This tutorial will walk you through the basics of optimap.

optimap is a package that can be imported and used in Python scripts. Python is a freely available programming language that is also very popular in scientific computing. The simplest way to access the functionality of optimap is to import it at the beginning of a new Python script as follows:

import optimap as om

When running this command in a terminal / Python shell or as part of a Python script and optimap was installed correctly, there should be no further output. We now have access to all the functions in the optimap package, and it can then be accessed by typing om. followed by a specific function as shown below (e.g. om.load_video()). If the import produces an error then optimap was not installed correctly, see Installation Guide for further details.

optimap relies heavily on other open-source software packages and libraries, foremost NumPy, which is a numerical programming library, Matplotlib, which is a library for plotting data, and OpenCV, which is a library for computer vision. In this example, we will import numpy and matplotlib right after optimap as follows:

import numpy as np
import matplotlib.pyplot as plt

You do not necessarily have to import numpy and matplotlib in your analysis scripts as it will be imported internally by optimap. Here we imported these packages to be able to work directly with some of their functions in our script and write some custom code for analysis and plotting.

If you encounter any issues with the steps above please see the Installation Guide.

Loading a Video file

The following file formats are currently supported by optimap:

• .tif, .tiff (TIFF) image stacks

• Folder containing sequence of TIFF or .png (PNG) images

• .gsd, .gsh (SciMedia MiCAM 05)

• .rsh, .rsm, .rsd (SciMedia MiCAM ULTIMA)

• .dat (MultiRecorder)

• .npy (numpy array)

• .mat (MATLAB), loads the first field in the file

We can use the optimap.load_video() function to load a video file, see also Tutorial 13: Import / Export (IO). The code below will automatically download an example file from our website cardiacvision.ucsf.edu and load it into our workspace as a video. Alternatively, you could load your own file by replacing filepath with the filename of your video which you have stored somewhere on your computer. The example file shows a fibrillating, weakly contracting rabbit heart stained with voltage-sensitive dye (Di-4-ANEPPS) imaged using a Basler acA720-520um camera at 500fps. Due to the staining, the action potential wave is inverted, i.e. an upstroke is observed as a negative deflection. The data is from [Chowdhary et al., 2023] and we extracted a short part of the original recording and saved the otherwise unprocessed raw video data as a numpy file (.npy). Experimenters: Jan Lebert, Shrey Chowdhary & Jan Christoph (University of California, San Francisco, USA), 2023.

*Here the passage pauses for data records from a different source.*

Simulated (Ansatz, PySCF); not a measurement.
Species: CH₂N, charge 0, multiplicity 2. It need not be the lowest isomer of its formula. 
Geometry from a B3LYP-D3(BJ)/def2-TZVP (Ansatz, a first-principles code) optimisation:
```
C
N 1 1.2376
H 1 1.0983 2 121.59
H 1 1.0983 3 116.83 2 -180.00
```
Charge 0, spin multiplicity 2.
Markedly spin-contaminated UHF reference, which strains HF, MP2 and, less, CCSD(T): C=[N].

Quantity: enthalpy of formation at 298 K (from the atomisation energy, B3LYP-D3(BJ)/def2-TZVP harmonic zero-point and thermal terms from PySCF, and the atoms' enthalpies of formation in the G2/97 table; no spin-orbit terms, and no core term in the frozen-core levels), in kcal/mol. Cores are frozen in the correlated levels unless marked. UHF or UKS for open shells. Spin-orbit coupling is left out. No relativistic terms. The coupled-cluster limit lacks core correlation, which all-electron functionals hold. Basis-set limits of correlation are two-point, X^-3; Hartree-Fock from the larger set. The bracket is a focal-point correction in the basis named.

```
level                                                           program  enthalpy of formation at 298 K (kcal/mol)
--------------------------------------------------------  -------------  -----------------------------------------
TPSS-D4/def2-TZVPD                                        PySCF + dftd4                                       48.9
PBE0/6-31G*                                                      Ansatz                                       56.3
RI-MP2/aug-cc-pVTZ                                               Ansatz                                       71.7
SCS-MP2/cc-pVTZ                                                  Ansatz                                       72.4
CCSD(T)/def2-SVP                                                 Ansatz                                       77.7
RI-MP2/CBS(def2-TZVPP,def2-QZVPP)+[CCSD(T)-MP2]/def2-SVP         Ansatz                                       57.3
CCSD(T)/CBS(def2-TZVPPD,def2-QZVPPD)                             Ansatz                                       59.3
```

filepath = om.download_example_data("VF_Rabbit_1.npy")
# alternative if you downloaded the file to your desktop
# filepath = 'VF_Rabbit_1.npy'
video = om.load_video(filepath)

om.print_properties(video)

------------------------------------------------------------------------------------------
array with dimensions: (1000, 390, 300)
datatype of array: uint16
minimum value in entire array: 51
maximum value in entire array: 3884
------------------------------------------------------------------------------------------

optimap imports video data as three-dimensional NumPy array, where the first dimension is time and the other two dimensions are the x- and y-dimensions, respectively. This convention is used throughout the library. The function print_properties() displays the dimensions and maximal and minimal intensity values of a video. Our example file has 1040 video frames. See load_video() for additional arguments, e.g. to load only a subset of the frames or to use memory mapping to reduce memory usage.

video = om.load_video('Example.dat', start_frame=100, frames=1000, step=2, use_mmap=True)

For some file formats, optimap can also load the corresponding metadata using load_metadata(). For example, the following code loads the metadata of a MiCAM ULTIMA recording:

metadata = om.load_metadata('Example.rsh')

To crop, rotate, or flip a video see optimap.video for a list of available functions.

Playing Videos

Videos can be viewed using either:

1. the built-in viewer show_video() based on matplotlib

2. Monochrome, which is a more advanced and performant viewer with better interactive features

Using the built-in Viewer

om.show_video(video, skip_frame=3);

See API documentation for show_video() for a list of available arguments. For instance, it is possible to specify a title, a value range (vmin=0, vmax=1) and colormap:

om.show_video(video, title="Example video", vmin=0, vmax=1, cmap="gray", interval=20)

Using Monochrome

Monochrome needs to be installed separately. We will provide installation instructions soon.

import monochrome as mc
mc.show(video, "raw video")

See the monochrome documentation and monochrome.show() for more information. For example, click in the video to view time traces at the selected positions.

Viewing and Extracting Traces

Using optimap it is possible to quickly extract and display optical traces from any location in a video and display them using the built-in player. With the select_traces() it is possible to interactively select, extract and view an optical trace. Click on the video image on the left to select a single position or multiple positions. Right click to remove positions. Close the window to continue.

traces, positions = om.select_traces(video, size=5, fps=500)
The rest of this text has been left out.